Step 4: The Evaluator

The evaluator is the heart of the interpreter. We define a Value type for runtime values, and an Env for the environment (variable bindings):

module Eval where

import AST
import qualified Data.Map.Strict as Map

-- Runtime values
data Value
  = VInt Int
  | VBool Bool
  | VClosure Name Expr Env
  deriving (Show)

-- Environment: maps variable names to values
type Env = Map.Map Name Value

-- Evaluation
eval :: Env -> Expr -> Either String Value
eval env expr = case expr of

  Lit (LInt n)  -> Right (VInt n)
  Lit (LBool b) -> Right (VBool b)

  Var name ->
    case Map.lookup name env of
      Just v  -> Right v
      Nothing -> Left $ "Unbound variable: " ++ name

  Let name val body -> do
    v    <- eval env val
    eval (Map.insert name v env) body

  If cond t f -> do
    cv <- eval env cond
    case cv of
      VBool True  -> eval env t
      VBool False -> eval env f
      _           -> Left "Condition must be a boolean"
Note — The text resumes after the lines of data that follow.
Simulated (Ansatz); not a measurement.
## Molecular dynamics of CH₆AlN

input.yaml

  Lam x body -> Right (VClosure x body env)

  App f arg -> do
    fv  <- eval env f
    av  <- eval env arg
    case fv of
      VClosure x body closureEnv ->
        eval (Map.insert x av closureEnv) body
      _ -> Left "Cannot apply non-function"

  BinOp op l r -> do
    lv <- eval env l
    rv <- eval env r
    evalBinOp op lv rv

  UnOp op e -> do
    v <- eval env e
    evalUnOp op v

evalBinOp :: Op -> Value -> Value -> Either String Value
evalBinOp op (VInt a) (VInt b) = case op of
  Add -> Right $ VInt  (a + b)
  Sub -> Right $ VInt  (a - b)
  Mul -> Right $ VInt  (a * b)
  Div -> if b == 0
           then Left "Division by zero"
           else Right $ VInt (a `div` b)
  Eq  -> Right $ VBool (a == b)
  Neq -> Right $ VBool (a /= b)
  Lt  -> Right $ VBool (a < b)
  Gt  -> Right $ VBool (a > b)
  _   -> Left "Type error in binary operation"
evalBinOp And (VBool a) (VBool b) = Right $ VBool (a && b)
evalBinOp Or  (VBool a) (VBool b) = Right $ VBool (a || b)
evalBinOp _ _ _ = Left "Type error in binary operation"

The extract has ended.